Rob Speyer.
Rob Speyer
President and CEO at Tishman Speyer
Last year's rank: 12
Despite a record-low year of activity for New York City’s real estate market, Tishman Speyer has barely slowed down, completing $11 billion in deals over the last 12 months.
The firm has expanded into proptech, life sciences, and large-scale mixed-use development. Those efforts include the launch of two SPACs (special purpose acquisition companies) totaling $250 million and $300 million, respectively, and a merger with smart-lock maker Latch valued at $1.56 billion. It also raised $1 billion with its life sciences investment platform, Breakthrough Properties.

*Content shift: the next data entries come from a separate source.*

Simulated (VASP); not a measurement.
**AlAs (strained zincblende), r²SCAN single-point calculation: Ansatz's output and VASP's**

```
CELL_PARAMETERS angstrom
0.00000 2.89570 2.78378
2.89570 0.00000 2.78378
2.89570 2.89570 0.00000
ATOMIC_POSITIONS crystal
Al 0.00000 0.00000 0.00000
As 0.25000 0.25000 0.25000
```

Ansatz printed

In San Francisco, Tishman Speyer just broke ground on a 28-acre, mixed-use waterfront development, Mission Rock, which will include 1,200 apartments, 1.4 million square feet of office and 8 acres of public open space.
The family-owned real estate company has also been pretty busy in the five boroughs. It is wrapping up construction on 11 Hoyt, a 57-story, Downtown Brooklyn condo tower designed by Studio Gang. The Spiral, its 2.8 million-square-foot Hudson Yards office tower, topped out in February at its full 1,014-foot height.
Nearby, in Chelsea, Tishman is also redeveloping the upper portion of the post office at 341 Ninth Avenue into office space. And, at Rockefeller Center, the landlord is slowly picking up Landmarks Preservation Commission approvals for a number of public space improvements in the 22-acre, 1930s office complex. The proposal includes a rooftop park above Radio City Music Hall and a pedestrian bridge to 1270 Avenue of the Americas.
Overall, the firm completed 800,000 square feet of New York City office leases in 2020, and currently has 4.8 million square feet of commercial space under construction there. On the residential side, it started an affordable housing arm in July, focused on acquiring and developing low- and middle-income housing in the five boroughs.
Speyer said he felt optimistic about the outlook for his New York City portfolio, even with the leasing slowdown.
“I’m not ready to make predictions, though I do expect leasing activity will pick up during the second half of this year and continue gaining momentum throughout 2022,” he said in a statement. “Our main focus right now is being here to welcome our customers when they are ready to come back.”—R.B.R.